This is an interesting question in part because of the different definitions currently in use. For symmetry, our annual top 25 under 25 rankings make age 25 the point when players cease being prospects, while the Dunc’d On Basketball NBA podcast sets the bar slightly lower at age 24.
Realistically, there’s no one point where players are what they are. It’s always possible for individual outliers — such as Kyle Lowry — to develop into All-Stars in their late 20s. However, there probably is an age at which these kinds of transformations become far more the exception than the expectation.
To study this, I sliced my wins above replacement player metric (WARP) data for players who entered the league since 2002 and have reached at least age 32.
First, I found the most total WARP for these players over any three-year span of their career, which measures peak value. Naturally, LeBron James (75 WARP) leads this group, followed by former MVPs Kevin Durant (64), James Harden (63.5) and Stephen Curry (63).
Then I looked at which measures of player performance through a given age best predicted those peaks. That turned out to be WARP the previous season and over the past three with an adjustment for age. Armed with those two statistics, I separated the group of players by age and ran separate linear regressions to see how well they predicted three-year peak by age.
The results look more or less like you might expect. When players are in their early 20s, there’s a lot of uncertainty about how good they’ll eventually be. Only slightly more than half the variation in peak value can be explained by performance to date. By the time players reach the point at which they typically top out, in their mid-to-late 20s, variation in recent performance explains more than 85% of peak value.
The important question is when the curve of explanatory power of the regression vs. age flattens out. That happens a bit later than I expected — not until seasons the player finished at age 26. Admittedly, that’s pretty late to describe a player as a prospect. I think 25 is probably a good cutoff for that because the added predictive power between 25 and 26 is less substantial than at earlier ages. We also see far fewer sizable jumps in projected peak value at age 26 than 25.
Still, to focus an individual like Jaylen Brown, jumps are still possible. Perhaps the best hopeful comparison for Brown in our sample is DeMar DeRozan, who had also been a one-time All-Star entering his age-26 season but had never made All-NBA. DeRozan averaged a career-high 23.5 PPG in 2015-16, and was voted All-NBA third team as the Toronto Raptors reached the Eastern Conference finals.
If Boston hangs on to Brown, that’s the kind of incremental advancement they’ll be hoping to see.

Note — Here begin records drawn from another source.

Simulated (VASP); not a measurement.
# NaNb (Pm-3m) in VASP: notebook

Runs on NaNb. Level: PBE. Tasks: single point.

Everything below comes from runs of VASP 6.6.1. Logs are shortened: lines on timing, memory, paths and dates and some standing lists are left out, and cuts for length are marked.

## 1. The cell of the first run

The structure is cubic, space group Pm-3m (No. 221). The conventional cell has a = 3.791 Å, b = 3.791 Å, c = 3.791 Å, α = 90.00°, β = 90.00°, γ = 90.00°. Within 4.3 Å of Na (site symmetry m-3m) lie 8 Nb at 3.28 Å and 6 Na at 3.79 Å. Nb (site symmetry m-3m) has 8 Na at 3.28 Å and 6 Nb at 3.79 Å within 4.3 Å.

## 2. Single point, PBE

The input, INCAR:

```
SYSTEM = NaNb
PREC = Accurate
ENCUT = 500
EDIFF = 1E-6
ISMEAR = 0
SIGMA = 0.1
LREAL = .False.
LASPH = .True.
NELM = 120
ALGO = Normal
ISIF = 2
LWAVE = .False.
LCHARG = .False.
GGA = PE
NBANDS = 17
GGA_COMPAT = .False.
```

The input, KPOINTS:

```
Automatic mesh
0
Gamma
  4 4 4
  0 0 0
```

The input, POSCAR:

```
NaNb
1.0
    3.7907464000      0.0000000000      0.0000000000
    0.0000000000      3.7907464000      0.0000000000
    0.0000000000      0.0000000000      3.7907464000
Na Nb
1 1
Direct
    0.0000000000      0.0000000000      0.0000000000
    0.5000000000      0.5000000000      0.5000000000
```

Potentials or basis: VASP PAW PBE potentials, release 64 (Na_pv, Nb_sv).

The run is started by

I have a theory that Mikal’s defense leads to offense more than any of the other DPOY candidates (ie high value pick 6 steals) – is there any data on that kind of thing?
— Gareth (@Gareth_giggs) May 11, 2022
This is something Second Spectrum’s Insight tool allows us to quantify. Here were the leaders during the 2021-22 regular season in “pick-six” steals that led immediately to scores by the player who came up with the steal unassisted.
Mikal Bridges finished in the top 10 in this category and was the leader among the 11 players who received votes for Defensive Player of the Year last season (Matisse Thybulle of the Philadelphia 76ers was next among that group with 21 pick-sixes, while winner Marcus Smart had just nine).
Although the likelihood of turning into a fast-break score on the other end is one of the reasons I think steals are generally undervalued, I’m not sure this should be a big consideration in Defensive Player of the Year voting. After all, rim protection is still the defensive skill that translates most consistently into strong team defense, and there’s nothing magical about pick-sixes as compared to steals that lead to teammates scoring in transition.
It is interesting to note that Smart’s steals yielded the worst offensive rating on the subsequent possession (1.2 points per possession) among the 14 players with at least 100 steals in the regular season, per my analysis of play-by-play data. But Thybulle (1.5 points per possession) was atop this group ahead of his former college teammate Dejounte Murray despite being outside the top 10 in pick-sixes.
@kpelton what are the odds kyrie has his jersey retired by any team? Who is the best player to never have their number retired by any organization?
— Jack Doherty (@dohertyjohn617) March 16, 2022
Although Jack posed this question back in March, it remains relevant as Kyrie Irving‘s future with the Brooklyn Nets looks murky. I do think Irving will ultimately have his jersey retired by the Cleveland Cavaliers after hitting the biggest shot in franchise history to clinch the team’s only NBA title, but suffice to say the Boston Celtics won’t be retiring Irving’s number and things aren’t looking good in Brooklyn.
As for the second part of the question, the answer — with an asterisk — is George Mikan, the NBA’s first great player. Because the Lakers subsequently moved from Minneapolis to Los Angeles, Mikan’s No. 99 is officially “honored” by the Lakers but not considered retired.
There’s a similar explanation for why Hall of Famer Gary Payton hasn’t had his jersey retired. Payton was just a year into retirement when the Seattle SuperSonics moved to Oklahoma City and has rejected the idea of a ceremony in a city where he never played. Instead, Payton is waiting for the Sonics to return. Paul Arizin retired before the Warriors moved from Philadelphia to the Bay in 1962 and has never had his jersey retired as a result.
Hall of Famer Artis Gilmore is also in an interesting spot because his best years came with the now-defunct Kentucky Colonels of the ABA. Had Gilmore spent his NBA prime with another franchise, his jersey might be retired, but the Chicago Bulls have understandably been picky, retiring just four numbers in franchise history (Michael Jordan, Bob Love, Scottie Pippen and Jerry Sloan).
I was most surprised to discover that Steve Nash’s jersey wasn’t retired by the Phoenix Suns, for whom he won two MVPs. The Suns did induct Nash into their ring of honor and give him a similar ceremony, so I’m not sure whether he actually counts toward this question.